A measuring mistake at a Mississippi marathon puts runners short of qualifying for the Boston Marathon
Published 11:20 am Wednesday, December 13, 2017
Runners who completed the Mississippi Gulf Coast Marathon last weekend in hopes of qualifying for the Boston Marathon will have to go to Louisiana and do it all over again due to a measurement error that fell just short of the 26.2-mile qualifying distance.
The Sun-Herald reports that marathon director Jonathan Dziuba says a “measurement mishap” along Interstate 110 means runners only completed 25.905 miles.
Here’s the Sun-Herald’s rundown of what happened:
- Runners made complaints Sunday that the course was not 26.2 miles. By Monday, they were submitting Strava and Garmin data to Dziuba to show that the race was short.
- At first, runners were getting a standard response to distance discrepancies related to satellite data, for Dziuba personally measured the course set for certification, and turnarounds were marked to his exact specifications, he said.

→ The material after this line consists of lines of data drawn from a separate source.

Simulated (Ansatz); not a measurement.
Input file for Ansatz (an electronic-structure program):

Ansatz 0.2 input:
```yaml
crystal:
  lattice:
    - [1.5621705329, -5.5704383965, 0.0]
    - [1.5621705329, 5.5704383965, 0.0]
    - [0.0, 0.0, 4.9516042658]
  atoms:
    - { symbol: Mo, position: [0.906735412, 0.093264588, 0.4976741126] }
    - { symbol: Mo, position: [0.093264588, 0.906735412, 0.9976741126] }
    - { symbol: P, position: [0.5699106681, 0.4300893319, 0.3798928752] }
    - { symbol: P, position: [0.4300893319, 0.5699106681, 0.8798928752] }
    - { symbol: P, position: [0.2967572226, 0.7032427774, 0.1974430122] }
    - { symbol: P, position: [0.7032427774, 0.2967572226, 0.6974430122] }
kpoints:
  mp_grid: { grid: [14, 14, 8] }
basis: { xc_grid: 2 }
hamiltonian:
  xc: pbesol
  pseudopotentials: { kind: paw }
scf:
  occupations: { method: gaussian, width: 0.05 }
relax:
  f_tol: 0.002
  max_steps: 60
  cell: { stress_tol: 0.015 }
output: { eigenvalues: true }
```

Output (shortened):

- The error occurred when Dziuba instructed the person measuring and setting the turnarounds on Interstate 110 to set turnaround point at the second interstate truss mark. Runners should have, in fact, turned around at the third truss mark.
Dziuba emailed the runners to apologize for the error. Runners who would have qualified are being given free entry in the upcoming Louisiana Marathon free of charge to aim for Boston once more.
“It was my absent-mindedness that led to communicating to that person the incorrect instructions,” Dziuba said in the email. “I am deeply sorry for this series of events. I’m sorry that I didn’t recognize it earlier and that our responses have not been on point due to that. I always trust my staff and my people and they confirmed they did exactly as instructed. It wasn’t until later that I realized my instructions were wrong.”